A consensus is growing in the European Union on the efficacy of a financial transactions tax that should presage quick progress towards enactment of legislation in 2012, said EU Tax Commissioner Algirdas Semeta. In remarks before a European Parliament group, the Commissioner noted that a financial transactions tax is the only policy instrument that can ensure that financial institutions make a fair and substantial contribution to public finances, can discourage high frequency trading, and can reduce competitive distortions. Neither a financial activity tax, nor a bank levy, nor a levy on bonuses, nor exposing financial services to VAT would deliver on all these goals, he remarked.
The European Commission has recommended that a financial transaction tax be applied to all financial transactions, in particular those carried out on organized markets such as the trade of equity, bonds, derivatives, and currencies. The tax would be levied at a relatively low statutory rate and would apply each time the underlying asset was traded.

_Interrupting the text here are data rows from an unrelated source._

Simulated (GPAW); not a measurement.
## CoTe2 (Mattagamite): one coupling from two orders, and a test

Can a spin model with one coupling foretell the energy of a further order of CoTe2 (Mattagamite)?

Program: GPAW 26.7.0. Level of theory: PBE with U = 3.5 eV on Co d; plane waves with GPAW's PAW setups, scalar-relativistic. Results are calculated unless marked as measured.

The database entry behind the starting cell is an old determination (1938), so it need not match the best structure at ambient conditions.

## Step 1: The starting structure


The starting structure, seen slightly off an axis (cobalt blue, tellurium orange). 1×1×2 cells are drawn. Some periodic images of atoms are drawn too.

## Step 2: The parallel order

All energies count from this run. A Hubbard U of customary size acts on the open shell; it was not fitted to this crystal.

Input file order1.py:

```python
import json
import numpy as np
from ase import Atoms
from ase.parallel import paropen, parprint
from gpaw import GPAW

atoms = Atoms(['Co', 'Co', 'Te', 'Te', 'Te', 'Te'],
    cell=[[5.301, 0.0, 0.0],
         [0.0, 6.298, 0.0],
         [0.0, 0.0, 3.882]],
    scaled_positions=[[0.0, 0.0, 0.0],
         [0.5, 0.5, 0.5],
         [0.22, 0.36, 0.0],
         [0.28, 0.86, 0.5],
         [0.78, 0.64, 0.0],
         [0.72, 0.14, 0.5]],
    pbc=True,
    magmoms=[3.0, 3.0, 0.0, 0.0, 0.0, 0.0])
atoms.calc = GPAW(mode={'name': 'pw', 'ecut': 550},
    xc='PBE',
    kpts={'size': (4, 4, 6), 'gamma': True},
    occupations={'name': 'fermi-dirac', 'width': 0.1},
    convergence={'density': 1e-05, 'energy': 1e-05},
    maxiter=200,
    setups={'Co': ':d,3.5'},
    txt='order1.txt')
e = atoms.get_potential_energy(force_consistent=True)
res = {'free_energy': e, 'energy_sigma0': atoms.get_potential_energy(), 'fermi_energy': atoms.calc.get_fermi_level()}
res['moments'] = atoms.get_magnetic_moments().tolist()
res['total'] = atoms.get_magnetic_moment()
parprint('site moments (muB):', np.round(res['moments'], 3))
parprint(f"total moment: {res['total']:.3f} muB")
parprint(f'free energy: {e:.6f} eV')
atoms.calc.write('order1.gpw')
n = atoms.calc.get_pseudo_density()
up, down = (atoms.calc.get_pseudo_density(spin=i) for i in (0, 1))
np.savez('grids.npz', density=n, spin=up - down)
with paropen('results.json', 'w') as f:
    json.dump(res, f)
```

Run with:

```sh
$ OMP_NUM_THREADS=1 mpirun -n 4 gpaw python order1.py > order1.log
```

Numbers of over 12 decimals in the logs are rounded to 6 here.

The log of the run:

After a first debate on the Commission’s proposal for a financial transactions tax in the ECOFIN in November, the Tax Commissioner has detected the start of a convergence of views among the Euro zone members. The proposal must now be analyzed in detail by the Member States.
It is important to be clear on the scope of this tax, emphasized the Commissioner. The financial transactions tax will tax the trading typically carried out by financial institutions. The day-to-day financial activities of ordinary citizens or companies will not to be taxed, he pointed out, and neither would be the primary markets where companies and governments issue securities necessary to finance their activities. Therefore, financing of the real economy such as industrial projects will not be directly affected, he added, thereby mitigating the risk of adverse economic effects.
Moreover, the tax rate proposed is very low in order not to penalize medium and long term investing strategies. Only aggressive and very active investment strategies, such as high frequency trading or very actively-managed pension and hedge funds, will be affected.
In addition, the proposal contains measures to fight tax avoidance effects. In this respect,together with low tax rates differentiated per product group, the Commission proposes taxation at the place of establishment of the financial institution. In combination with other administrative tax cooperation instruments and regulatory reforms aiming at more financial market transparency, it will adequately target tax avoidance. As a result, reasoned the Commissioner, delocalization would not be an option for avoiding the tax, unless the operator wants to completely abandon European markets and clients in the European markets.